Here’s a silly question – if you’re not going to look at the score when you play, where should you look? Vocalists typically look out at the audience, as do many instrumental soloists. Pianists (and a few others – cellists, guitarists, etc.) are in a slightly unusual position because they can easily look at their fingers, where all the work is happening, and indeed many do stare at their fingers throughout a recital. But recently I’ve started to wonder if this is really such a good thing. Why do we do it? Apart from large jumps or passages with complicated finger-work, is it really necessary? Surely it must move some of our mental focus away from the quality of the sound and towards the alarming acts of speed and dexterity required?
I always memorise, and I always look at my fingers when I play. Knowing what the hand patterns look like on the keyboard forms a key part of my visual memory of the piece. When I practice away from the keyboard, I can more easily visualise my hands moving over the black and white keys than I can recall the score. When I play in the dark, I focus on what I know my hands look like on the keyboard. I’ve always thought this visual memory useful, providing an extra link between my motor memory and cognitive knowledge of the notes. But is that true? I wonder if focusing on the physical mechanics of sound production and ‘getting all the notes right’ means I am too focused on each individual note or chord, and not sufficiently in tune with the interpretation and phrasing. Would I express the emotional content of the music better if I didn’t focus on my hands to the exclusion of all else, but only glanced down when necessary and concentrated instead on softening my gaze and listening to the sounds?

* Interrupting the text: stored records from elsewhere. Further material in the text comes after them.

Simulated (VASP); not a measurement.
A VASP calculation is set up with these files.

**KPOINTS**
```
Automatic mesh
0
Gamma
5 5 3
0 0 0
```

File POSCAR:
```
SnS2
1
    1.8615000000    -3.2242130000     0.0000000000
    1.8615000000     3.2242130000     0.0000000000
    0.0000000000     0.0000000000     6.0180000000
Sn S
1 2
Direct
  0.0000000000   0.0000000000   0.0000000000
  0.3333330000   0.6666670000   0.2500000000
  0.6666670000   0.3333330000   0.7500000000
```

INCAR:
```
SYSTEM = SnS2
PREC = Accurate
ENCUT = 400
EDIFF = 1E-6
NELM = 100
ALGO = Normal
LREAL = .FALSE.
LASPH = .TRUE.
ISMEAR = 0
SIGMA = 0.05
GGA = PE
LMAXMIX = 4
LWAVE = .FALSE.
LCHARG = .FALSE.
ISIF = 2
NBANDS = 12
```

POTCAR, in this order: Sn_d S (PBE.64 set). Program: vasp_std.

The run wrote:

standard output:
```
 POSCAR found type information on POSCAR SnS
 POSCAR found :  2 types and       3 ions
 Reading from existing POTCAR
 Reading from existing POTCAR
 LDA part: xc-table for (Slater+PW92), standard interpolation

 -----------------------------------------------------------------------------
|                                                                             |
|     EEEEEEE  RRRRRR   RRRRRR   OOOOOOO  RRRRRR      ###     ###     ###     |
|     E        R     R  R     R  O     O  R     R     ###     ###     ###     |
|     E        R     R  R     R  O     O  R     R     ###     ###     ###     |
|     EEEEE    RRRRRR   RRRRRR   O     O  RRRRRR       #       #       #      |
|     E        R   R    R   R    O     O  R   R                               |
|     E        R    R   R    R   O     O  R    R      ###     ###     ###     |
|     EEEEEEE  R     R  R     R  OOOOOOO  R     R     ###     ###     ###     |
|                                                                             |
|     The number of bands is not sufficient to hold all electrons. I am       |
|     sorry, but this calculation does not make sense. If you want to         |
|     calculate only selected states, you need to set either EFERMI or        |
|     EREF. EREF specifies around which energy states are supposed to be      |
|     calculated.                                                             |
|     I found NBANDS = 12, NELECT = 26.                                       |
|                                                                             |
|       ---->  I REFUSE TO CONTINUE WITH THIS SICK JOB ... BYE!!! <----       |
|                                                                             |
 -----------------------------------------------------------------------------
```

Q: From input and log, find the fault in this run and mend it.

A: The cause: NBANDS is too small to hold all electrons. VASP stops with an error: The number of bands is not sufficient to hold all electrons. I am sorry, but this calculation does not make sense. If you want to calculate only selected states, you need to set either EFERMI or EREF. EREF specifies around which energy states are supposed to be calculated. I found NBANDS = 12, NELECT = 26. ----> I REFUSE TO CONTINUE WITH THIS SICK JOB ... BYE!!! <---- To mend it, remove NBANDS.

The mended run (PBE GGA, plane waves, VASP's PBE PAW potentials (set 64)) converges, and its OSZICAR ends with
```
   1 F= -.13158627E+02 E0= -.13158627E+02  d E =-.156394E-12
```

Ever the experimentalist, I decided to try this out with a new piece – Scarlatti’s wonderful B minor sonata (K.87). The piece is quite fugal in nature, with multiple different voices and very few jumps or large intervals. The hands are often close together but are busily doing different things. Like all of Scarlatti’s astonishing 555 keyboard sonatas, the piece is a single short movement divided into two approximately equal (repeated) halves. Despite its formal Baroque elements and complicated counterpoint, the piece is quite heart-breakingly beautiful. Here’s the wonderful Horowitz playing the piece with his usual aplomb:
This seemed like the perfect piece to investigate playing without staring at my hands. So I’ve spent the last week or so memorising the piece, and can now play it all without looking at my hands no problem (though so far I haven’t tried it in front of anyone else!). I have to say that I love the freedom of playing and really listening to what’s going on, only focusing on my fingers when I know I need to. I feel more connected with the sound, with the shape of the phrases, and feel more able to bring out different voices. However, at the same time, I feel strangely disconnected from my fingers (until a wrong note brings me crashing back to reality!). I don’t visualise my hands when I’m play, and having memorised it this way, I find it almost distracting to look down and watch my hands meandering over the keyboard! Playing with my eyes shut is wonderful, but I’ve been warned previously that we perceive sound differently when we shut our eyes, and I feel even less connected with the physical action of actually playing the notes. Somewhat ironically, I often find myself looking straight ahead towards the score – though on closer inspection, it usually turns out to be the score of a different piece that I’m completely ignoring! It’s actually nice not to look at anything in particular while playing.
I don’t think I would want to dispense with the visual memory of my hands at the keyboard for most pieces or for performances. But I would like to try to incorporate more freedom into my playing – to eliminate the need to focus on my hands and allow me to concentrate more on shaping the sound. Perhaps this is the first step in that direction.